Re: RFC: Memory Tiering Kernel Interfaces

From: Aneesh Kumar K.V
Date: Mon May 02 2022 - 02:26:34 EST


Wei Xu <weixugc@xxxxxxxxxx> writes:

....

>
> Tiering Hierarchy Initialization
> ================================
>
> By default, all memory nodes are in the top tier (N_TOPTIER_MEMORY).
>
> A device driver can remove its memory nodes from the top tier, e.g.
> a dax driver can remove PMEM nodes from the top tier.

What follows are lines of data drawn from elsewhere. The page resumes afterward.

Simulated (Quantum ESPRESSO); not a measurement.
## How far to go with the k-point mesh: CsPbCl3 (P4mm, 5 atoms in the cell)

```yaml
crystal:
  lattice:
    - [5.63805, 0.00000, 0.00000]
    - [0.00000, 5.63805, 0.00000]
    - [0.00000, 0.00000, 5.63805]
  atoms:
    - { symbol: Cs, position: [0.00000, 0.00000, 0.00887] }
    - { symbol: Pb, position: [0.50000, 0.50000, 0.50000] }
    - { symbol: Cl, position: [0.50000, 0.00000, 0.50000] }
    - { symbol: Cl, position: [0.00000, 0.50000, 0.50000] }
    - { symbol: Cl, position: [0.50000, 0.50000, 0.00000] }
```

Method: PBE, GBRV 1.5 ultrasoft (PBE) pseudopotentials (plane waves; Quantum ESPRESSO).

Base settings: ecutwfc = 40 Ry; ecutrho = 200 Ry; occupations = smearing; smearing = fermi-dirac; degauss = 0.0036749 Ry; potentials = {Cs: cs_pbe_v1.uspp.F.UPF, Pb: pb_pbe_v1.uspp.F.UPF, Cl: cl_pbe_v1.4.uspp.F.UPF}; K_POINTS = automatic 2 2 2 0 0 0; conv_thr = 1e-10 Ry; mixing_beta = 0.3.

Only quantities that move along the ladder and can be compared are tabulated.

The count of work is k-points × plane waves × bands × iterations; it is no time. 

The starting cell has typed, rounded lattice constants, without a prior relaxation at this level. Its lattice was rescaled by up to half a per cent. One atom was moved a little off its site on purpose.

Should we look at the tier in which to place the memory an option that
device drivers like dax driver can select? Or dax driver just selects
the desire to mark a specific memory only numa node as demotion target
and won't explicity specify the tier in which it should be placed. I
would like to go for the later and choose the tier details based on the
current memory tiers and the NUMA distance value (even HMAT at some
point in the future). The challenge with NUMA distance though is which
distance value we will pick. For example, in your example1.

node 0 1 2 3
0 10 20 30 40
1 20 10 40 30
2 30 40 10 40
3 40 30 40 10

When Node3 is registered, how do we decide to create a Tier2 or add it
to Tier1? . We could say devices that wish to be placed in the same tier
will have same distance as the existing tier device ie, for the above
case,

node_distance[2][2] == node_distance[2][3] ? Can we expect the firmware
to have distance value like that?

>
> The kernel builds the memory tiering hierarchy and per-node demotion
> order tier-by-tier starting from N_TOPTIER_MEMORY. For a node N, the
> best distance nodes in the next lower tier are assigned to
> node_demotion[N].preferred and all the nodes in the next lower tier
> are assigned to node_demotion[N].allowed.
>
> node_demotion[N].preferred can be empty if no preferred demotion node
> is available for node N.
>
> If the userspace overrides the tiers via the memory_tiers sysfs
> interface, the kernel then only rebuilds the per-node demotion order
> accordingly.
>
> Memory tiering hierarchy is rebuilt upon hot-add or hot-remove of a
> memory node, but is NOT rebuilt upon hot-add or hot-remove of a CPU
> node.
>
>
> Memory Allocation for Demotion
> ==============================
>
> When allocating a new demotion target page, both a preferred node
> and the allowed nodemask are provided to the allocation function.
> The default kernel allocation fallback order is used to allocate the
> page from the specified node and nodemask.
>
> The memopolicy of cpuset, vma and owner task of the source page can
> be set to refine the demotion nodemask, e.g. to prevent demotion or
> select a particular allowed node as the demotion target.
>
>
> Examples
> ========
>
> * Example 1:
> Node 0 & 1 are DRAM nodes, node 2 & 3 are PMEM nodes.
>
> Node 0 has node 2 as the preferred demotion target and can also
> fallback demotion to node 3.
>
> Node 1 has node 3 as the preferred demotion target and can also
> fallback demotion to node 2.
>
> Set mempolicy to prevent cross-socket demotion and memory access,
> e.g. cpuset.mems=0,2
>
> node distances:
> node 0 1 2 3
> 0 10 20 30 40
> 1 20 10 40 30
> 2 30 40 10 40
> 3 40 30 40 10
>
> /sys/devices/system/node/memory_tiers
> 0-1
> 2-3

How can I make Node3 the demotion target for Node2 in this case? Can
we have one file for each tier? ie, we start with
/sys/devices/system/node/memory_tier0. Removing a node with memory from
the above file/list results in the creation of new tiers.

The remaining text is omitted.